NU Online News Service, April 4, 3:01 p.m. EDT

Circumstances surrounding David Sokol’s recent resignation from Berkshire Hathaway are credit negative for the company, Moody’s Investors Service says, due to an appearance of conflict of interest and, more broadly, management succession risk at the company.

Sokol served as chairman of Berkshire’s MidAmerican Energy, NetJets and Johns Manville units. He announced his resignation last Monday.

The conflict-of-interest concerns stem from Sokol’s involvement in identifying Lubrizol—a chemical company—as a Berkshire acquisition target. Moody’s says that a March 30 Berkshire statement indicates that Sokol traded Lubrizol shares during December and January, around the time of his discussions with Lubrizol and Citibank regarding the acquisition.

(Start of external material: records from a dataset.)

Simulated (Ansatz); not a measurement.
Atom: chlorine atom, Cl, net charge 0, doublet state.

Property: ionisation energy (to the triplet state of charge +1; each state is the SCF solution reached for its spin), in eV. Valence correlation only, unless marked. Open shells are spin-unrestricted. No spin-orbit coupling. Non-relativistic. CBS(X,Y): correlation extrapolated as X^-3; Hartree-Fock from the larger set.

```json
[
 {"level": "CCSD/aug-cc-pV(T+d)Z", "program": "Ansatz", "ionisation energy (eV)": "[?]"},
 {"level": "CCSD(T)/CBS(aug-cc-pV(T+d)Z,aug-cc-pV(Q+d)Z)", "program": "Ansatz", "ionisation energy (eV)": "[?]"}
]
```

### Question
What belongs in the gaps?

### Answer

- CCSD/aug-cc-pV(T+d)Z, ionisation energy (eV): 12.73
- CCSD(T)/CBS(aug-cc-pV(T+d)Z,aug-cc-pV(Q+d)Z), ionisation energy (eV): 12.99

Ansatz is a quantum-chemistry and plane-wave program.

“We believe that [Sokol’s] trading of Lubrizol shares around the time of his discussions with Citibank and Lubrizol creates the appearance of a conflict of interest on his part,” Moody’s says. “In addition, these activities may be investigated by the Securities and Exchange Commission, the Financial Industry Regulatory Authority, and other parties. Finally, the sequence of events raises questions about the adequacy of Berkshire’s risk controls, particularly in the area of securities trading, where Berkshire is an active player.”

Moody’s says it expects Berkshire’s management team to address any repercussions quickly, and adds that the company’s “Aa2” senior debt rating and stable outlook are not affected at this time.

Speaking more broadly about Berkshire’s governance challenges, Moody’s says the company “faces management succession risk given the vital role played by CEO Warren Buffett, 80, in shaping strategy and managing investments.”

Moody’s adds, “As Berkshire prepares for a leadership change, we expect the firm to develop more robust governance practices, risk oversight and risk controls.”